# Identifying Asset Pairs For Pairs Trading

## Roadmap

Last time, we talked about how to identify stationary time series. Today we continue this line of thought by defining cointegration and looking at its usage in trading. In particular, we will discuss how a pairs trading strategy works.

## Motivation

If we remember that stationarity assumes that a mean of a time series exist, we can conclude that if the time series wanders too far off its mean, it receives a pull back. Thus, the time series is mean reverting. If the time series is a series of prices, which is below its mean, we can conclude that it will rise back to its mean. So we can buy it and make profit by selling, if the price is back at its mean. The other way around, if the time series is above its mean, we can short the asset, and assuming mean reversion, we will make money in the long run.
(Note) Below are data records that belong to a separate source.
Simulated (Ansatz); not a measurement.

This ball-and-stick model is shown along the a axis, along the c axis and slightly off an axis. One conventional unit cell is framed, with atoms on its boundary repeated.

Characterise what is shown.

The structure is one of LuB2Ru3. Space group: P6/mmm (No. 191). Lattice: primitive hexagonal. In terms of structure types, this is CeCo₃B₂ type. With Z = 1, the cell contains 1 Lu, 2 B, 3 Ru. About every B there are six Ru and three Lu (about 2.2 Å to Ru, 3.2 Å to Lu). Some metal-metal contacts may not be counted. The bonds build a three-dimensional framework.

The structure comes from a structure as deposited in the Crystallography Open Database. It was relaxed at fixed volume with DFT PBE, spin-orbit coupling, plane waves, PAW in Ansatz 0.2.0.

## Excursion: Continuous time

If you are familiar with stochastic processes, you may want to ponder the analogy to an Ornstein-Uhlenbeck process. An Ornstein-Uhlenbeck process is a stochastic process \(X_t\) which satisfies the following differential equation: \(\begin{align} dX_t = \theta (\mu-X_t)dt + \sigma dW_t \end{align}\) Here, \(\sigma\) is volatility, and \(W_t\) is Brownian motion. More interesting are the remining variables: \(\mu\) is the mean and \(\theta\) is an “elasticity coefficient”. The higher \(\theta\) is, the stronger is the pull towards the mean.

## Pairs Trading

Unfortunately, simple mean reversion is hard to find. E.g. in stocks
this would mean, that the company does not grow. But we may be able to
construct a tradeable stationary time series.
In a pairs trade the goal is to find two assets, such that a linear
combination of the assets is stationary.
In math that amounts to finding two time series \(X_t\) and \(Y_t\)
such that a \(\beta\) exists with
\(\begin{align}
X_t = \beta Y_t + e_t
\end{align}\)
and the \(e_t\) stationary.
If this holds, then the series \(X_t\) and \(Y_t\) are called
*cointegrated*.

In the real world, that amounts to finding two companies which do
nearly the same, so the same economical factors apply. Two
companies which produce the same product and are in the same country
are affected by the same economical factors. But if one of them has a
failure in their supply chain, it may recover and thus we have a good
chance of a cointegrating relationship. A bunch of oil companies may
be a good pick. Or what about airlines.

Of course we could also go the other way, and scan random stocks for
cointegration. This will sometimes not work, since if we work with a
p-value of 5%, every 20th detected cointegration relationship will be
pure garbage.

## How do we test cointegration?

If we knew the \(e_t\), then we could run an augmented dickey
fuller test, like we did in the last post, but unfortunately, we do
not know them. Thus, the traditional approach, also called the
*Engle-Granger two step method*, is to first estimate the process
\(e_t\) using, e.g., ordinary least squares and then testing \(e_t\)
for stationarity.

## Code

For this code I have set up a Jupyter notebook and converted it to markdown. If you are interested in toying around with the data yourself you can download the full notebook here. We test cointegration between the stock prices of Coca Cola and Pepsi, since they may be exposed to the same economical factors.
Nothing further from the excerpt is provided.